SAN ANTONIO -- CUNA Mutual Group President/CEO Jeff Post didn't wear a hooded black robe during his speech on the economy at the NASCUS State System Summit.
However, given the bleak assessment of the economy that he gave, one might forgive people for thinking of him as the grim reaper.
"We're clearly not in a recovery, and we face the potential risk of the economy declining before it fully stabilizes," Post said. "I believe we're entering a new economy-one that will not have the type of growth or accumulation of wealth we've seen in previous decades. I also believe it's very important to have our eyes wide open for the future. In times of great challenge, there are also opportunities to improve, differentiate and gain market share."

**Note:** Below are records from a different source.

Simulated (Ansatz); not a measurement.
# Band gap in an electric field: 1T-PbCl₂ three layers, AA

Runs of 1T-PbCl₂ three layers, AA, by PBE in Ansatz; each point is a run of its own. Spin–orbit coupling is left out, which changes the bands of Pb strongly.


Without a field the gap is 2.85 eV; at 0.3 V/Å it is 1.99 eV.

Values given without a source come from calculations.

Post said one of the reasons that the economy is still sluggish is because people aren't spending enough money to generate more growth. He noted that consumer debt now represents 120% of personal income, down from 130% last year. While that is healthy for individuals, it's not great for businesses that need additional sales so their bottom lines improve and they can hire more employees. He also noted that $1.3 trillion of consumer debt is delinquent.
Post said although the official unemployment rate is 9.6%, that statistic is misleading because it doesn't count those who have stopped looking. He added that the real unemployment rate is between 10% and 20%, and the economy can't really be considered to have recovered until that figure declines considerably because "there is no such thing as a jobless recovery."
He also said the trends in housing are worrisome, especially the fact that during the second quarter, 14% of people were delinquent on their mortgages and as of July the pace of home sales was the slowest in six and a half years.
Post noted that the situation is even bleaker in some states and cited the fact that 65% of all mortgages in Nevada are underwater.
The dismal housing market is also making it harder for some people to use home equity to fund their retirement, he pointed out.
Post said while he feels better about the economy than he did in 2008 and 2009, "I am clearly not bullish." He said the uncertainty about future tax rates and health care costs are causing businesses to be cautious about spending money on big-ticket items and to hire new people.
But his speech wasn't all negative. Post explained how credit unions can take advantage of the nation's economic difficulties by using this time to reevaluate how they do businesses and prepare themselves for better times ahead.
"This is a great opportunity to clarify your strategy and what sets you apart. Now is the time to improve by leveraging your strengths and reducing costs in areas where you don't differentiate," he said.